Inside the engines powering life at sea
For more than two centuries we’ve relied on engines to power our exploration, travel and trade on the seas.
With each new generation of engine technologies, we’ve travelled faster and safer with less impact on the environment.
It’s been a long, exciting journey since the early days when the wind carried the First Fleet’s eleven ships to Sydney Cove on January 26, 1788.
To recognise their voyage this Australia Day, and the spirit of adventure behind marine engine development, here is a look at the technologies that helped connect the world.
Sailing by steam
Marine steam engines emerged during the early 19th century and became a popular propulsion method for turning paddle wheels and propulsion screws, or what’s today called the propeller.
These external combustion engines used wood, coal or fuel oil to fire the burners that turned water into steam inside large boilers, or pressurised tanks. The steam was then used to drive pistons moving inside a cylinder, which then turned the drive mechanism.
Andy Munns, an engineer and teacher at Sydney Heritage Fleet, said the primary advantage of steam engines was releasing ships from the limitations of variable wind conditions.

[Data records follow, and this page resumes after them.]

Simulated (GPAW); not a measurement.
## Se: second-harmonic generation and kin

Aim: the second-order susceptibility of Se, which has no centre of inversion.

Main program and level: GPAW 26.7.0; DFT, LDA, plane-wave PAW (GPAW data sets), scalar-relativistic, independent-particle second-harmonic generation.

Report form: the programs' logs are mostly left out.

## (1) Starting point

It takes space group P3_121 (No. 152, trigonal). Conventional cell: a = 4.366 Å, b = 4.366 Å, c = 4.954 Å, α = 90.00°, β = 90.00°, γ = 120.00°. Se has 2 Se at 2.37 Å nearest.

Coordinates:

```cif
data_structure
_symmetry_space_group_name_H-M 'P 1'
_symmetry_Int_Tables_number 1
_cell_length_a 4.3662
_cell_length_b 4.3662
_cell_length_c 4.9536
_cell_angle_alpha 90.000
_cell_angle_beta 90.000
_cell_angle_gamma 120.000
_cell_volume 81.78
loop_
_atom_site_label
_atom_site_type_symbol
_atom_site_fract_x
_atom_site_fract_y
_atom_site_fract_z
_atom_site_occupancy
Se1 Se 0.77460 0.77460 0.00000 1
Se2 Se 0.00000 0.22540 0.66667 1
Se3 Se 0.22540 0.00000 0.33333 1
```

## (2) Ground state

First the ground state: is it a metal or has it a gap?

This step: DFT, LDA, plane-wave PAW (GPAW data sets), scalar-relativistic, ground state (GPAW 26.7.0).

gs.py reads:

As metallurgy improved, early copper and wrought iron engines were replaced with stronger steel engines. “Cheaper and higher quality steel led to higher quality pressures and more powerful engines,” he explained.
Three piston models known as triple-expansion engines let steam flow through successively smaller cylinders. The steam also cools through each stage before being recycled in the boiler.
The steam engine reached its zenith with triple-expansion engines featuring vertical pistons, an efficient design that’s echoed in the internal combustion engines of today.
As internal combustion engine technology developed through the 19th and 20th centuries, reciprocating diesel engines superseded steam turbines as more efficient and reliable power sources.
The diesel engine, or compression-ignition engine, followed the invention of the gasoline engine in the late 1800s. Both diesel and gasoline engines use a spark or small explosion to convert chemical energy from fuels into mechanical energy that push pistons inside cylinders. Like steam engines, the pistons drive a crankshaft and propeller.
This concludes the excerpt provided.